A. Scarlatti: Passio Secundum Johannem

Giuseppina Bridelli [Evangelist], [Salvo Vitale Jesus], Millenium Orchestra, Choeur de Chambre de Namur, Leonardo García Alarcón
57:30
Ricercar RIC378

You have to read almost to the end of the booklet to discover that this is a composite work, created for this live performance by the director by inserting six of the Responsori per la Settimana Santa  from a bound collection of Scarlatti’s Holy Week music held in Bologna into his better known John Passion which can be reliably dated to 1685 in Naples.

This accounts for the abrupt change in style between the sombre polyphonic motet-style insertions and the continuous, narrative-based semi-operatic setting of the Vulgate text of John’s Passion. In this performance the Evangelist is a mezzo soprano, singing in a relatively strict measure with other characters and turbae  interjections. In this mix of recitative and arioso, it is mostly the chorus and the Christus that have the string accompaniment after the opening section. An attempt to colour the narrative and make it more dramatic by introducing changes of instrumentation into the substantial continuo line – cello, double bass, theorbo, archlute, triple harp, bass viol, organ and harpsichord – is only partially successful in making the Passion more dramatic and fluid. The text is predominantly set in major keys, with none of the modal flavour that makes the Germanic Passion narratives so antiquely ambivalent and soul-searching. This just sounds like post-Cavalli on a dull day.
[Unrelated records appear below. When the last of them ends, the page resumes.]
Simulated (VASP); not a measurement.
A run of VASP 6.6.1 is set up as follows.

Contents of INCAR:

It is partly that the singers – all bar two of whom are drawn from the well-prepared and well-known chorus – are not really specialists in this kind of music, so the effect is rather dated, and the vocal characterization and fluency we now expect from HIP performances just isn’t there.

As you can tell, I do not find this work – in this performance – a transformative experience. But recordings of Alessandro Scarlatti’s Passion secundum Johannem  are not that common, so while I prefer the Schola Cantorum Basiliensis version with Rene Jacobs under Fritz Neff, I’m glad to have heard it.